But you’ll need a $200 subscription to watch.
The NBA have always been early adopters when it comes to embracing virtual reality. Last year, the major sports league teamed up with NextVR to capture the 2015 All-Star Game and slam-dunk contest in 360° VR video.
Today, NBA Digital has once again teamed up with NextVR, announcing that they’ll be broadcasting at least one game every week during the season in VR, which tips off October 25th. The VR livestreamed games, will be complete with dedicated announcers, multiple camera angles, and VR-optimized graphics to keep track of the game. Game breaks will be filled with in-venue entertainment, behind-the-scenes footage from the arena and VR-specific commentary.
This is a first of its kind deal for VR, boding well for the future of virtual reality as a sports and entertainment medium.
There is one catch though. You’ll need a $200 yearly subscription to NBA League Pass, a streaming service that lets you watch live and on-demand games with your smartphone, tablet, set-top box and the web. If you want to preview the experience before forking over the dough, the NBA will be offering a trial on October 27th during the game between the San Antonio Spurs and Sacramento Kings.
Fans with a Samsung Gear VR headset and a compatible Samsung smartphone can experience the free
preview by accessing the NBA Channel within the NextVR app. Later this season, the offering will be
expanded to support additional VR headset options.
A full schedule of weekly VR games will be announced at the end of this month, but we can expect 25 games this season, with all 30 teams appearing at least once.

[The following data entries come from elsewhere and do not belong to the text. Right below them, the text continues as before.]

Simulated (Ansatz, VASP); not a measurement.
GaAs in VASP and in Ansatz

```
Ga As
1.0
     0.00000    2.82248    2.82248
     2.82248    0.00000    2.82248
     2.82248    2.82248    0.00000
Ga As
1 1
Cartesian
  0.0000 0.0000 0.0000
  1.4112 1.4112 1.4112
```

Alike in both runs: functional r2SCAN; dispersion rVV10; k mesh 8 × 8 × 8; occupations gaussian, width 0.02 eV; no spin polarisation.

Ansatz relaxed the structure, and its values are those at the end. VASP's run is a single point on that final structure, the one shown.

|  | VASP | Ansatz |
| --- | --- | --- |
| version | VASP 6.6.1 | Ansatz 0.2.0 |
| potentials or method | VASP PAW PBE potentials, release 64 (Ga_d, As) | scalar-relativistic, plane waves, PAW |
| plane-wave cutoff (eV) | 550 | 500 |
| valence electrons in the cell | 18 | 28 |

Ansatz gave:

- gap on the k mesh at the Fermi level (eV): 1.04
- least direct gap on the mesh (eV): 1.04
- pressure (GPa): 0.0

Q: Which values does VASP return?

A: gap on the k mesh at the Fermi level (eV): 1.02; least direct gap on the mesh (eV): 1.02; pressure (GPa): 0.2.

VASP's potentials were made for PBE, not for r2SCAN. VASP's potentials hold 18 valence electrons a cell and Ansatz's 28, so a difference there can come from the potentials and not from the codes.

Last month, the NBA teamed up with Oculus on a 25-minute long VR documentary, Follow My Lead: The Story of the 2016 NBA Finals, narrated by actor Michael B. Jordan. Although we might not be used to longer form VR content, the length of the film turned the focus on the story, not the technology. The creators also pushed what is typically seen in the length of cuts for VR, using quick cuts that averaged 6-8 seconds versus a more common approach of 10 seconds or more.